AQRU Plc, incorporated on 31 October 2019 and registered in England and Wales under the Companies Act 2006 with company number 12291603.

Registered Office:
9th Floor, 16 Great Queen St, London WC2B 5DG

The Company is subject to the UK Takeover Code.

The Company’s shares are traded on the Access segment of Aquis Stock Exchange Growth Market (TIDM) under the symbol: DEFI

ISIN: GB00BN6JHS87; SEDOL: BN6JHS; Legal Entity Identifier: 213800JY9TG4848ZLR34

Joint Brokers:
Novum Securities LTD, Tennyson Securities

AQSE Corporate Adviser to the Company:
Novum Securities LTD

Legal advisers to the Company:
Fladgate LLP

Auditors to the Company and Reporting Accountants:
Kreston Reeves LLP

Registrars:
Computershare Investor Services PLC

Number of Ordinary Shares in issue:
1,211,225,646

Percent of securities in public hands:
21.5%

Outstanding Warrants:
96,200,000 and this is 7.9% of the Fully Diluted Share Capital

Significant Shareholders:
Phillip Blows – 127,884,880 – 10.6%
Mountain View Ventures AG – 127,209,883 – 10.5%
Marallo Holdings Inc* – 73,246,633 – 6.0%%
Cause Ventures Inc.- 70,672,153 – 5.8%
Digby Try – 61,354,412 – 5.1%

*Marallo Holdings Inc is controlled by Michael Edwards, a director.

Corporate Governance

The Directors are committed to maintaining high standards of corporate governance, and propose, so far as is practicable given the Company’s size and nature, to comply with the QCA Code.

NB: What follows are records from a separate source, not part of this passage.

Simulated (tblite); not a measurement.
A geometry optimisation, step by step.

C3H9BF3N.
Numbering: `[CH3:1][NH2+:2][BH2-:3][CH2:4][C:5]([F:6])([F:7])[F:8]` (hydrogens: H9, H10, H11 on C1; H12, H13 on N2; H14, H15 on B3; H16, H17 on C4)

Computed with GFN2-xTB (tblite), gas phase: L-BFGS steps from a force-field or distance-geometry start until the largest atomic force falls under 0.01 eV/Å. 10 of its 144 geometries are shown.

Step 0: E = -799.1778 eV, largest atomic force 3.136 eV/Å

The Company has established an Audit Committee with formally delegated duties and responsibilities. The Audit Committee will, on Admission, comprise Timothy Le Druillenec and Mark Rutledge. The composition of this committee may change over time as the composition of the board changes.

The Audit Committee will determine the terms of engagement of the Company’s auditors and will determine, in consultation with the auditors, the scope of the audit. The Audit Committee will receive and review reports from management and the Company’s auditors relating to the interim and annual accounts and the accounting and internal control systems in use throughout the Company. The Audit Committee will have unrestricted access to the Company’s auditors.

The Remuneration Committee, which comprises Timothy Le Druillenec and Mark Rutledge, is responsible for the review and recommendation of the scale and structure of remuneration for senior management, including any bonus arrangements or the award of share options with due regard to the interests of the Shareholders and the performance of the Company.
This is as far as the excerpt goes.